The late-night June sky was exceptionally clear, rabid with wild stars. As I walked home from a Silverlake bar, I witnessed the usual constellations—Orion, Ursa Major. In addition, I spotted new, undiscovered formations. I named them all: Zardoz, Love Bullet, Moonlight’s Motel.
An elderly Hispanic man approached me. Rumpled white shirt, black Dickies. His face: a complex map of worry lines. There was a dog at his feet—a mish-mash of sheltie, collie, and pure innocence. The collarless canine trotted happily alongside the old man.
“Beautiful dog,” I said, as we met eye-to-eye.

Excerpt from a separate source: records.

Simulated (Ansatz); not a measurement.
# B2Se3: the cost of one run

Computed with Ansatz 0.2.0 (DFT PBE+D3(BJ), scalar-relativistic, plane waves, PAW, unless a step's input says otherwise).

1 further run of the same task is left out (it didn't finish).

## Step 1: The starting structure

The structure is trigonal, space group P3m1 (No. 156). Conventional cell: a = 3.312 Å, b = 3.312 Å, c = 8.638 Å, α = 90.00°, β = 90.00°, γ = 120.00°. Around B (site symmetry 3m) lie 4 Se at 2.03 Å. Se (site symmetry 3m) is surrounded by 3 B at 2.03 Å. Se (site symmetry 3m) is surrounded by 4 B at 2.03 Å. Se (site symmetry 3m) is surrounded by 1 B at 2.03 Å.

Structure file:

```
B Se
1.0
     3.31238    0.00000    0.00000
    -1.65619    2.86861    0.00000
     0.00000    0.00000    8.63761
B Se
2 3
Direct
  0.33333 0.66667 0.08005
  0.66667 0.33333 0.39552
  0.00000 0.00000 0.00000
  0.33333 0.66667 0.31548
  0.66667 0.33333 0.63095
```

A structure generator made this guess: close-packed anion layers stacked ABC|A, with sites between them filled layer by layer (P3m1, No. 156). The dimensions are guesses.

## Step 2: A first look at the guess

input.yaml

The old man grunted, “Damn dog’s not mine. She’s been following me.” He kept walking. Never once looked at the animal. Just stared straight ahead, into the flash and burn of liquid diamond headlights streaming down Sunset Boulevard.
The dog remained by his side.
That dog was screwed, I realized. It was obvious the old man didn’t care for her. As soon as he reached his destination, he’d slam the door in her face, leaving her to wander the streets. She’d be roadkill before sunrise.
I called out to her. She glanced back. I got down on one knee, called again. She bolted for me, jumped into my arms. I carried her back to my place. The whole way there she was a furry bundle of tail wags, whimpers, shivers, and happy licks.
* * *
When I was four, I received my first dog: a part-collie, part German Shepard that my brother and I named Bandit. I loved that dog intensely. Not knowing how to fully express that love, I’d squeeze Bandit tight, as if all my love could be transferred through brute force. Those love sessions generally ended with Bandit biting me, and my parents rushing me to the doctor. But I didn’t care. I always went back for more. That’s how much I loved that dog. That’s how much I wanted that dog to love me.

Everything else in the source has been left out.